Persistence on Kubernetes
In the previous post we got a simple pod running that logged some system information. But we had no way of storing anything — everything was ephemeral, as part of the container philosophy. In this post, we’ll cover two ways to achieve persistence in a Kubernetes environment:
-
NFS Mounted Drive. Our primary way to achieve persistence is to mount a directory from another filesystem (say, your
/sciclone/home/<user>
directory) into the Pod using the Network File Sharing (NFS) protocol. -
Persistent Volume. A more organic, but in a sense more advanced, approach is to establish a persistent volume (PV) via the Kubernetes framework itself. A PV is actually an abstract resource in K8S representing a piece of storage in the cluster — it could be local storage, cloud services, or even NFS. We request a PV with a Persistent Volume Claim (PVC), which incorporates the storage deliberately into the K8S resource management ecosystem.
But first:
NFS Mounted Drives
Let’s use our SciClone home directory as NFS-mounted persistent storage in a pod. We’ll take our simple manifest from the previous post and add specification to make this happen:
vol-pod.yml
apiVersion: v1
kind: Pod
metadata:
name: vol-pod
spec:
activeDeadlineSeconds: 1800
securityContext:
runAsUser: 123456 # this is your UID on the CM cluster
containers:
- name: vol-pod-container
image: "python:3.11-slim" # put whatever image you want
resources:
requests:
memory: "1Gi"
cpu: "1"
volumeMounts:
- name: home
mountPath: "/sciclone/home/stmorse" # replace with home path
command: ["/bin/sh", "-c", "sleep infinity"]
volumes:
- name: home
nfs:
server: 128.239.56.166 # this is the sciclone IP
path: /sciclone/home/stmorse # replace with your home path
Note the new portions of this YML:
-
Security context: this needs to be your UID on the CM cluster, to put you in the correct context to enable access to the home directory you’re requesting. If you leave this out, it will mount the drive but not let you into it! One way to find this number is to look in the (read-only)
/etc/passwd
file on CM. It will be the first 6-digit number after your username. Another way is to ask your helpful HPC team. -
Volumes. We need to add the volume mount details in two places: once at the container level (
volumeMounts
) and once at the spec level (volumes
). The container level lines are hooked to the spec-level lines via the “name” attribute, so ensure that matches (in this example, we used “home”). The spec level lines need to include the IP to the server where the filepath resides, in this case the SciClone IP.

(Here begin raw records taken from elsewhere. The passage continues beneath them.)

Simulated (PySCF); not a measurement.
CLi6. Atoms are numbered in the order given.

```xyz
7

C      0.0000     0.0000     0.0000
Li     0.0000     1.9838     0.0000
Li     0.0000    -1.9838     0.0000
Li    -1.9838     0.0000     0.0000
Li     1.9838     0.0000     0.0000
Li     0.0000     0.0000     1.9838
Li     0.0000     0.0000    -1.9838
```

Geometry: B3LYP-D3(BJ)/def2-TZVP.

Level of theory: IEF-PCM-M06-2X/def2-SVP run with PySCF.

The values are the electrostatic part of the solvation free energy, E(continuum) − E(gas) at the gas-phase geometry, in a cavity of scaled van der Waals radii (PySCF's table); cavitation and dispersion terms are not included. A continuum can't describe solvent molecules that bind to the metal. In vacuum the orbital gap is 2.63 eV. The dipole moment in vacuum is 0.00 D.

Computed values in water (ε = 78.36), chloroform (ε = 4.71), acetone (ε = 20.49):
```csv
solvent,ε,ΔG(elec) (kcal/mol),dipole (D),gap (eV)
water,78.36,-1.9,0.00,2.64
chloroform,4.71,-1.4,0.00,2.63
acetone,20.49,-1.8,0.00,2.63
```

Once you modify this YML to match your UID and home directory path, you can go ahead
k apply -f vol-pod.yml
and once it finishes creating, exec -it
into it
k exec -it vol-pod -- /bin/sh
and go check that your home directory is actually mounted:
cd /sciclone/home/your-username
ls
You could even try saving a test file with touch test.txt
, go to a different terminal and login to SciClone, and ensure it showed up.
Persistent Volumes
Another method for creating persistent storage on Kubernetes is using Persistent Volumes (PVs), which we allocate using Persistent Volume Claims (PVCs). As mentioned at the beginning of this post, PVs are a little more involved than just mounting a home drive with NFS, but they are more organic to the K8S ecosystem and may be the more appropriate choice as your project scales.
To access a persistent volume, you must specify both (a) the claimName for your volume, which the HPC team will provide, and (b) the path you want your persistent volume to be mounted in inside the pod. In the below example, I have been asigned a 500GB volume with the claimName dsmr-vol-01. You will not have access to this claim, and will need to replace it with your own. I am mounting this persistent volume to the path /kube/home within my pod, and then printing out the total disk space available.
Here’s an analogous example to the manifest above, but using a PVC:
pvc-vol-pod.yml
apiVersion: v1
kind: Pod
metadata:
name: claim-example
spec:
restartPolicy: Never
activeDeadlineSeconds: 1800 # 30 minutes
containers:
- name: pv-container
image: "python:3.11-slim" # image doesn't matter here
volumeMounts:
- name: home-volume
mountPath: /kube/home/
command: ["/bin/sh", "-c", "sleep infinity"]
volumes:
- name: home-volume
persistentVolumeClaim:
claimName: dsmr-vol-01
Notice the differences from the NFS-mounted example. First off all, we don’t need to specify a security context because that authorization layer is already captured by the PVC itself. We also aren’t specifying an external IP, because again, the PV is (at least abstractly) within Kubernetes.
Checking that it worked
Whether you’re working on an NFS-mounted drive or PV, let’s check the persistence is working.
We are going to create two files - one in the normal file system (that will be destroyed), and another in the persistent file system (that will be retained). Go ahead and k exec -it
into the pod. Now, first let’s create the file we know will be destroyed:
(Your command prompt may be slightly different depending on which YML example you’re running.)
root@claim-example:~# echo "This file is a goner" > ~/doomedFile
root@claim-example:~# cat ~/doomedFile
This file is a goner
Now, let’s create a file in our persistent storage. For the PV example, this is /kube/home/
— for NFS, it’s /sciclone/home/your-username
.
root@claim-example:~# echo "This file will live on" > /your/persistent/path/persistentFile
root@claim-example:~# cat /your/persistent/path/persistentFile
This file will live on
Now that we have our files, let’s destroy the pod and check it worked. Type exit
to get out of the pod, then kubectl delete pod <pod-name>
to delete the pod. Once it’s deleted, create it again, log back in — if you try to cat the two files we just created, you’ll now see:
root@claim-example:/# cat ~/doomedFile
cat: /root/doomedFile: No such file or directory
root@claim-example:/# cat /your/persistent/path/persistentFile
This file will live on
Voila! We now have persistent storage ability while working in a pod.